Monday, June 4, 2012

Two Years Before the Mast

Growing up, I had a copy of Dana's Two Years Before the Mast sitting on my bookshelf.  I never was really interested in it.  To my under-informed mind, the term "before the mast," conjured images of boring history of some dark, dusty semi-medieval era, strangely resembling Disney's The Sword in the Stone, before they invented sailing.  Didn't sound like a good read.  I am a somewhat vociferous reader, though, and eventually I felt compelled to pick up the book and read it.  I forget when...maybe in high school.  It definitely wasn't what I'd imagined.  It opened my eyes to the world of tall ships and sailing  (and I learned what "before the mast" really means).  I can't say that I've yet recovered from the impact that book had on me, which is a good thing in my opinion.

As I mentioned previously, it was while I was on a wind tunnel test in Switzerland in May 2010 that I became infatuated with PocketShip.  When I got home from that trip, I ordered that manual, just to stoke the imagination and assess how big of a project it would be.  The manual arrived a few days later, and I spent the last few nights of May reading it cover to cover.  On thing I remember is reading the chapter on building the spars.  I don't know why, but just seemed like a lot of fun.  It's been something I've looked forward to since the beginning.

Now, two years, almost to the day, after first reading the manual, I found myself slicing up some beautiful pieces of spruce...I was building my mast.  This was completely unplanned, but I guess it really did turn out to be two years before the mast!

Way back, I had weighed to cost and benefits of fir versus spruce, and decided the lower cost of fir outweighed the benefit of spruce.  As I've invested more time and money into this project, though, I reevaluated my decision.  I decided I really wanted the lighter weight aloft, and the cost differential wasn't that much.   Long ago, I had purchase fir for my bowsprit and boom (and even cut out the bowsprit), and fir they shall remain.  The booms of a gaffer should be heavy anyway for best sailing qualities.  And as for the bowsprit, well...whatever.  The mast and gaff, however, will be sitka spruce. This should make a sizable reduction in weight aloft. 

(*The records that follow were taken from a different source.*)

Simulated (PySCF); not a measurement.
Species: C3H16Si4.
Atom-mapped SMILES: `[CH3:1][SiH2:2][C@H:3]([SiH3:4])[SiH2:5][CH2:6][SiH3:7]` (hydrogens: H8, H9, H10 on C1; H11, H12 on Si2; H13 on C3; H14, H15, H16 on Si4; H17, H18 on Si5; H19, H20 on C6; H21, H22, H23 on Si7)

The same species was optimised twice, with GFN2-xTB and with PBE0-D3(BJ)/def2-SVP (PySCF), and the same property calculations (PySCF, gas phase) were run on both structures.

My "radar reflector."  I have no way of knowing if this will work.
The mast is hollow, of a square cross section, fashioned from four 3/4" staves.  The mast tapers from a 3"x3" box in the lower three-ish feet to a about a 2"x2" at the tippy-top.  Each end has a filler block, making the mast solid at the ends to support the loads of the mast pivot, gooseneck, the various hardware at the masthead.  Taking advantage of the hollow section, I cut a number of strips of aluminum foil, 2"-3" long, to stuff into the top of the mast to serve as a radar reflector.  Those 2"-3" should be right around the wavelength of a ship's radar, and hopefully will light it up like a Christmas tree.  With the Naval station so near by, it seems sensible.  Not that the Nimitz would be able to maneuver out of my little boat's way, but it's the thought that counts.
Todd at Martin Lumber was able to procure some nice, clear, vertical-grain 16'+ sitka spruce planks for me.  As before, my plan was to carry each plank home.  Fortunately, when I explained my plan (prefacing it with "you're gonna look at me like I'm crazy when I tell you how I'm getting these home") to Willie, one of the guys in the yard there, he offered to drop them off for me free of charge.  Another example of how Martin Lumber takes care of their customers.  Thanks, Willie!

The planks were 5/4 (dimensional) rough cut, so I had to spend about an hour running them through the surface planer to get the 3/4" (actual) required thickness.  I wish I had a picture...I nearly filled up a 32 gallon garbage can with spruce shavings!
Staves getting the epoxy-sealing treatment
I carefully laid out the tapers and cut them out with my trusty circular saw.  Then, the part I was dreading...cutting 3/8" deep rabbets in the sides for the fore and aft faces to slot into.  I could just picture wrestling with a 16' plank, trying to keep it up against the fence on the table saw.  I contemplated doing some fancy router work instead, but I finally took a deep breath and fired up the table saw.  It was actually a surprisingly smooth operation.  The rabbets were cut in no time!

From there, the operation was pretty straightforward: cut the blocks for each end of the mast; seal up the insides with a couple coats of epoxy; lather up the mating surfaces with thickened epoxy; clamp the thing together (stuffing my foil strips inside); and wait for the glue to dry.  Actually, there was on more step before I put the final stave in place. 

Blurry camera mode has been are the staves ready for the glue-up
I did the big glue-up fairly early in the day, and I used fast hardener, so by the evening, I was able to take the clamps off, sand down the squeezeout and use the router to put a nice 1/2" roundover on the corners.  It looks great.

Still blurry.  I did the glue-up outside so that I'd still have room to work inside the shop.  Note the proximity to the blooming rhody.  Only one bee managed to get distracted from the pink flowers and entomb its rear legs in the squeeze-out.

Blurry mode disabled.  Still a bad picture, though.  Here the mast has been cleaned up and the roundovers applied.

Speaking of bees, I saw one fly into a hole in the garage.  I wondered where the hole lead.  It lead into the garage...and the growing wasps' nest!  I dealt with this quickly.

Test fit of the lazarette hatches
Yes...I'm still sanding and getting getting distracted by a bunch of tasks that I want to get done before flipping the boat.  I managed to get the fiddly trim strips onto the transom skirt.  I made the cutouts for my lazarette hatches.  I cut the hole in the transom for the tiller and the hole in the bow for the bowsprit.  I filled the screw holes in the rubrails and got the dropboard retainer/companionway coaming thingies installed.  Okay, so I haven't actually spent more than a half-hour sanding since last update, but it I will, I promise.